The Fastest Way to Upload Data into PostgreSQL

According to Pareto principal, 20% of your code do 80% of compilation
-- Christian Mayer, The Art of Clean Code

Recently I changed my job from Data Analyst in a Big Tech to a Data Product Manager in Enterprise. And I was freaking out of FOMO concerning that Enterprise company would not challenge me enough to stay on point with technical approach to creative solutions. I gotta say, that I was wrong and my learning curve is as steep as it should be for anyone who changes the jobs in between to seize the learning opportunity.

The Problem with Pandas Default Insert

Recently our Data Team faced an interesting challenge. Our Airflow DAG was taking forever to upload a DataFrame into PostgreSQL. The culprit? The default pandas to_sql() method that uses INSERT statements.

Here's what happens under the hood when you use the default INSERT approach:

df.to_sql('table_name', engine, if_exists='append')

This innocent-looking line generates something like this for EACH row:

INSERT INTO table_name (col1, col2, col3) 
VALUES ('value1', 'value2', 'value3');

Imagine doing this millions of times! Each INSERT statement requires a round trip to the database. It's like delivering packages one by one instead of using a container ship. No wonder our DAG was running slower than my previous employer's internet connection.

Enter the COPY Method

One of the greatest mind in our team comes with the thought "I may have realized the fastest way to upload dataframe into PostgreSQL". Here's the core of the solution:

def psql_insert_copy(table, conn, keys, data_iter):
    dbapi_conn = conn.connection
    with dbapi_conn.cursor() as cur:
        s_buf = StringIO()
        writer = csv.writer(s_buf)
        writer.writerows(data_iter)
        s_buf.seek(0)

        columns = ', '.join('"{}"'.format(k) for k in keys)
        table_name = '{}.{}'.format(table.schema, table.name)
        sql = 'COPY {} ({}) FROM STDIN WITH CSV'.format(
            table_name, columns)
        cur.copy_expert(sql=sql, file=s_buf)

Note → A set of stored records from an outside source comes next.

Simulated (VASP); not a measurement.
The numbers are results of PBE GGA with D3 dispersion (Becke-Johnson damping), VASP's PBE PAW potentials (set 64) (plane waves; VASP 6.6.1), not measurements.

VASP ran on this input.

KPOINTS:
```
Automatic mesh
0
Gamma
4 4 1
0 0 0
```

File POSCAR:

Suggesting to use PostgreSQL's COPY command, this beast can handle bulk data loading like it's nothing. Instead of sending individual INSERT statements, COPY streams the data in a single transaction. It's like upgrading from a bicycle courier to a cargo plane!

The Results Speak for Themselves

Method	Time to Upload 1M Rows
INSERT	~20 minutes
COPY	~20 seconds

Yes, you read that right. What used to take half an hour now completes in seconds. Our DBAs finally stopped giving us the evil eye during peak load times.

Let's break it down

INSERT Method

Simple to implement
Good for small datasets
Better for real-time row-by-row updates
Easier error handling per row
Painfully slow for bulk uploads
Creates heavy network traffic
Causes database connection overhead
Makes DBAs cry

COPY Method

Blazing fast for bulk uploads
Minimal network overhead
Single transaction
Makes DBAs smile
More complex implementation
All-or-nothing transaction
Harder to handle individual row errors
Not suitable for real-time updates

Conclusion

If you're dealing with bulk data uploads in PostgreSQL, switching from INSERT to COPY is like upgrading from a Honda Civic to a Ferrari (without the expensive maintenance). Just remember - with great power comes great responsibility. Make sure your data is clean before attempting the upload, as COPY is an all-or-nothing operation.

The full implementation and comparison available in Askin Tamanli repository

Yours,
Bad Dog